Happy 25th Anniversary to Red Hot Chili Peppers’ seventh studio album Californication, originally released June 8, 1999.
It is a matter of human psychology that time appears to move faster the older we get. If you're reading this beyond the age of thirty, you’ll know this to be true. Younger audiences please be aware. Whenever a conversation about how this seems to be occurs, I always try and contribute what I call the Red Hot Chili Peppers Time Lapse Theory.
The anecdote goes something like this. In September 1991, L.A funk rockers Red Hot Chili Peppers released their now classic record Blood Sugar Sex Magik. This record was the band’s fifth and took them from a cult concern to international superstardom mainly thanks to the single releases of the mega anthem “Give It Away” and the beautiful rock ballad “Under The Bridge.” The band toured the record globally for years. The strain on the band was immense and the period ended with the band’s genius guitarist, John Frusciante, leaving to pursue a heroin addiction and an undercooked solo career.
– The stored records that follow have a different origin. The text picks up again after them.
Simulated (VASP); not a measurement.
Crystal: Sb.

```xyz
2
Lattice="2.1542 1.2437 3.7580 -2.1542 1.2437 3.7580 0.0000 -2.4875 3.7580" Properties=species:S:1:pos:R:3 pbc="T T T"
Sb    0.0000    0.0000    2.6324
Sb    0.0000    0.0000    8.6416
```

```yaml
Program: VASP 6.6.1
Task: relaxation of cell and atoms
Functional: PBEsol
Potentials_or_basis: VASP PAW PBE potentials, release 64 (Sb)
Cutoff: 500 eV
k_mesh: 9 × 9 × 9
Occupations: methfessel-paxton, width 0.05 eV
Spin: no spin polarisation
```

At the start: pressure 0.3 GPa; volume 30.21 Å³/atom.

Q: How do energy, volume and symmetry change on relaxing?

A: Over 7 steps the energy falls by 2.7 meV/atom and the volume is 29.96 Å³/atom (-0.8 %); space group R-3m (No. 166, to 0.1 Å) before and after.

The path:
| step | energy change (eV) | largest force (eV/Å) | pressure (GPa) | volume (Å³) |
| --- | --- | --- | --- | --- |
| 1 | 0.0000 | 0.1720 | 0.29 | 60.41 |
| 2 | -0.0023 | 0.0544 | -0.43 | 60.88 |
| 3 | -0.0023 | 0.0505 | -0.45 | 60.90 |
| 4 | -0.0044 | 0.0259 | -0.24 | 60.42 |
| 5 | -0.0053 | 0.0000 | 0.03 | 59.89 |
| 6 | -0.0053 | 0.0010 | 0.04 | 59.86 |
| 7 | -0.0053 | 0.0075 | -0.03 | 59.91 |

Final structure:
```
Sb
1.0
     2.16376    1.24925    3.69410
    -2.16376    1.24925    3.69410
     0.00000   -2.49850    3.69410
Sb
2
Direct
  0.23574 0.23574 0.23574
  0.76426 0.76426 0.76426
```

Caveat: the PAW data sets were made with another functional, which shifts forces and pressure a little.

In tatters but maintaining a united front (the Chilis’ had a knack for losing members), the band marched on, releasing a series of compilation records and live recordings, and in late 1995 eventually releasing another studio album titled One Hot Minute. Frusciante's replacement, former Jane’s Addiction guitarist Dave Narvarro offered the band a darker more metal edge to their funk rock sound. Though popular and offering another round of well-received singles (“Warped,” “Aeroplane”), One Hot Minute was not deemed a reputable follow-up to Blood Sugar Sex Magik. The record today is mostly discarded by fans and the bank alike.
Chili Peppers drummer Chad Smith later said of the record, “We don't really feel that connected to that record anymore.” And perhaps it’s clear to see why. Musically it was a departure, but on a personal level, Narvarro and the band’s vocalist, Anthony Kiedis, were heavily into drug use. The record affiliates itself with a dark moment in the band’s personal lives.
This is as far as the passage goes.